GBR meets with MMG to discuss its operations in DRC and what needs to be done to improve the business environment.
Looking at the current situation in the DRC, what does MMG believe needs to happen for the country to recognize its full mineral potential?
We need more robust conversations on how to improve the business environment to get investors excited, specifically by discussing how to support the large industries by bringing in smaller industries. There are not many small industries currently active in the DRC; most of them are sitting across the border where there is a more conducive business environment. We need to support the capacity of smaller companies to supply consumables and other items into the mining sector to promote a healthier industry overall. It is not the job for the mining industry to do grassroots development of these industries, however, discussion needs to happen between the private sector and the government to change the regulatory framework to the benefit of all the different industries.
How does MMG approach its relationship with the government in the DRC and how can the private sector best assist in improving the conditions in DRC?
We strive to be a leading positive influence and to promote constructive discussions about how to make improvements. The mining industry does not have the financial capacity to make these critical developments and it is the state’s responsibility to build the foundation for these industries. The mining industry would be the primary user of all these commodities from local businesses, but right now DRC does not have the right quality or quantity of product, equipment, people or businesses to keep the mining industry alive without importing.
How has the business environment in DRC improved since MMG started here in 2012?
There is still a lot of work to be accomplished, but there are improvements being made to the local infrastructure, although typically some provinces are favored over others in this respect. Nonetheless, there does not seem to be any improvement to the way of life of the general population. We pay our taxes and our royalties, but that money needs to go back into improving the country, the infrastructure and the business logistics, and that is where there is a breakdown.
What is your opinion on CSR (Corporate Social Responsibility) initiatives? What CSR programs have you seen working that need to be replicated by the mining industry?
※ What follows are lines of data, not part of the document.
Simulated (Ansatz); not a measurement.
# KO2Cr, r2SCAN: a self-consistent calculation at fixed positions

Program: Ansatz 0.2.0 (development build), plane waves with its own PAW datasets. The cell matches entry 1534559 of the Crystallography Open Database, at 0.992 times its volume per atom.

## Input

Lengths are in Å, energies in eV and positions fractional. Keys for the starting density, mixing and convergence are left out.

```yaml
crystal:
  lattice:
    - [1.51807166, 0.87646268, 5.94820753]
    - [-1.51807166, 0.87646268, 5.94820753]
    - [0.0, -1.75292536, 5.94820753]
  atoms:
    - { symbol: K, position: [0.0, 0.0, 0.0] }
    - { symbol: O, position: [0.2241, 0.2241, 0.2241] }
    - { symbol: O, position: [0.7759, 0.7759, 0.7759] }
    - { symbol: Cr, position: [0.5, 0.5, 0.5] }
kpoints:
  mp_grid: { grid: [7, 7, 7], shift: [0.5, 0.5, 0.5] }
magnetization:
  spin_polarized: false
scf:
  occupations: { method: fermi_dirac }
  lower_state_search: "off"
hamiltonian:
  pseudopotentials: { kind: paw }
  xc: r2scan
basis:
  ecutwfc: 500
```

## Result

Companies need to be cautious with the intent of their CSR because often these sorts of projects do not make significant improvements in the community. For MMG, CSR should demonstrate perpetuity and longevity; every dollar spent on the community today should have a knock-on effect for the community in the years to come. Globally, MMG has a yearly strategy where we look at different projects and decide where we want to put our money inside four different areas; education, health, sanitation and business acumen. We have our own social development department and we receive advice from experts in that field. In DRC, we have 20-30 villages with around 36,000 people deemed part of our surrounding community, and we have been able to transfer skills and knowledge — another critical component. We started off with fish farming and we had around seven dams; we now have 29 which the community was able to build on its own due to the transferred skills. Now they have not only a source of food, but also a marketable product.
As attention to environmental impact has become increasingly topical in the African mining industry, how has MMG shifted its policies and what sort of initiatives are present in the DRC?
We separate our waste into recyclable, non-recyclable and organic, but this is not continued outside our mine; there is no external recycling. Our waste oil is also recycled and refined to be given back to the local community to use as fuel. We try to recycle our tires, but the local businesses do not have the capability to re-use the rubber from them.
In 2015 the Katanga province became Haut-Katanga, losing the mining town of Kolwezi to the newly delineated Lualaba province. How has this change in borders impacted the DRC mining industry at large and AMS’s operations in the region?
Now that the province of Katanga has been split into four, Lualaba has the larger mining companies, while Haut Katanga has the smaller mining companies and the other two provinces have none. There are now four different government structures, which will make things more difficult for companies. The break-up may also have made things more difficult for the provinces in regards to their ability to re-inject capital back into deserving projects. There is also going to be more competition between the provinces, which may incur political action. Going forward, there are going to be significant problems with infrastructure if rail does not become functional because the only outcome is poorer roads.
Which aspect do you think will be the most challenging to overcome in remedying the issues you see in the current business environment?
The willingness of the government and companies to both make changes will present the greatest challenge. There needs to be more emphasis on searching for a common outcome because many of the industries that operate here are self-serving and want to enrich themselves at the expense of others. MMG wants to use the capital we have generated here to uplift the people while also providing a return to our shareholders. We need the government to demonstrate a readiness to work with companies as a partner and not create unnecessary punitive audits and fines. We need to work together to find out where the problems are and to fix them so we can create a mutually beneficial framework.
Kinsevere is set to close by 2024. What is MMG’s longterm strategy in the DRC?
We want to expand and remain in this area. We are actively exploring the field, but if we do not find anything or are not able to partner with another state miner, then we could be shutting our doors and going somewhere else. It is incumbent on the state miners to be more open and transparent. My investors find it tough to invest without certainty purely because of the business environment. Nonetheless, we want to invest in Africa, and our interest is in the Copperbelt region although not exclusively. MMG intends to become a $20 billion company by 2020. We have three years left to achieve this goal, and we see the ability to be successful in Africa.